Monday, January 9, 2023

Monkeys and Scrabble Ladies



 

January 5 2023, Someplace further up the river


After a fine lunch of what I don’t recall we were set upon your own devices for a couple hours. This meant, novels to read, sun rays to catch, letters and numbers in a grid to write out and from time to time get a refill of your wine glass.


Afternoon entertainment was how to cook a Papaya and a fish salad. The papaya I’ll never do, just not my style, the fish salad I might.


We were supposed to spend the night outside of an internet village, but ran out of river time. Sundown 545 and no river traffic after that. At least no Pandaw river time. So at 530 we nosed into a nearby sandbank and tied one line to a tree and the other to a big rock. It was not what I had planned, but getting off again and feeling sand between my toes was pretty nice.

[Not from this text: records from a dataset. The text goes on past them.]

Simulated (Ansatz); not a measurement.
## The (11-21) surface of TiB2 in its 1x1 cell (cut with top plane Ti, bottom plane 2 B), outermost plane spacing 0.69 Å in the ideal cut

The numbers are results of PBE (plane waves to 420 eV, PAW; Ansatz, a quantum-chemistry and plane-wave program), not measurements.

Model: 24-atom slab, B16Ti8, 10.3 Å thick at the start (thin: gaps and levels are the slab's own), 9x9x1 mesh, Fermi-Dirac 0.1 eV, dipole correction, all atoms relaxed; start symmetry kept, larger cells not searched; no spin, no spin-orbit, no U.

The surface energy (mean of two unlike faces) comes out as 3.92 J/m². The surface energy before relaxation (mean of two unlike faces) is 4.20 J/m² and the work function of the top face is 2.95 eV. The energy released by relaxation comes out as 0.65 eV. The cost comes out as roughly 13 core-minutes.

Two of my tribe started playing at badminton one of them I am sure was pretty athletic, but the birdie would come to her and she would hit at it like you do a tennis ball, flat back. In badminton you have to hit it up and back The birdie would come to her, and she’s hit it – splat! - into the sand. Try and try again, flat, not up. Then a high flier came to her, she went back to a great overhead smash tripped and both she and the birdie landed on their rounded parts in the sand. Of course this didn’t happen in a vacuum and anyone with a camera, phone or sketchpad all got it captured for future generations. At least she missed the cow patty, I think.


Again dinner came and conversations needed to be made. I had already heard most of the stories from my tribe, so I seated myself with the opposing tribe. That and there were no seats available with my tribe. I say tribe jokingly but after a few days like people find like people. The opposing side was the ‘Ladies who Scrabble’ and their respective Casper Milquetoast husbands. Boring and tittery. Except for one man who had enough ego for the lot of them and he monopolized the entire meal time with tales of daring do, like shopping in Saudi Arabia, which is much less entertaining than it should be if you use his tale as the baseline. Needless to say, I’ll eat solo before I waste any more precious seconds of my life with the “Ladies who Scrabble”


I know there was an evening something to do, but I’ve already forgotten what it was.


Today the boat pulled away exactly at 7am and within an hour we reached the place we had intended last eve. Because of the annual flooding the villages are all built a mountain goat climb from the water’s edge and this village was typical. The exception to this village climb is that instead of alluvial sand the banks was vertical volcanic rock. Sharp as a razor and straight up. Small cracks are there from time to time and at each crevice there was a crew member to grab a wrist and Sherpa the passengers up the cliff face. It might be an exaggeration a hint, but it was steep, and sharp.


The village to me was the same as the last and the one before. The major difference in that today the Travelin’ School M’arm was in place today and all of the usual gaggle of children with learning their letters or numbers or … something that is really unlikely to be of use to them later in life, since it is either cultivation, fishing or child rearing that the vast vat majority of them will ever need to know.


The adults seemed welcoming to us, with Vieng stopping to chat and ask them about life. One Pandaw aged man only had one arm. He had it shortened when he struck an unexploded ordinance 30 years ago. He refereed to it as ‘the American bomb’. And I guess you really can’t blame him. The bomb statisticians say the for nine years, every eight minutes a load of bombs was dumped on Laos, and they weren’t even in the Vietnam war! Only about 2/3 of the bombs got instantaneously smaller as planned, which left 1/3rd of them to hang around for the unfortunate farmer, child or livestock before changing and ending lives years later.


Through the village we tromped,, peeking into their homes and looking under the rugs for dirt. Across the creek was the Buddhist temple and the only thing to hold a tourist’s attention were the two monkeys that the monk had captured and leashed to a tree in Saffron cloth. The simian slaves were cute and entertaining. Someone gave a child a couple Lao Kip to get a banana bunch. The monkey’s thought it was Thanksgiving, Christmas and New Years all rolled into one. One of the two Florida sisters offered a banana to and got a snarl. So, the smart thing to do in that case is to step closer and reach within easy monkey grasp to your elbow. For a woman in her 60’s she has surprisingly good reflexes in jumping back from an aggressive ape. She is not ‘The Monkey Whisperer’.


Back to lunch and then speaking of necessary life skills we had a class on how to fold a napkin to look like a Kimono or a Rose, and then for extra credit how to make an Elephant out of a bath towel and two washcloths. All skills that we will use daily the remainder of our lives.


Afternoon doldrums have set in so I’ll stop for now.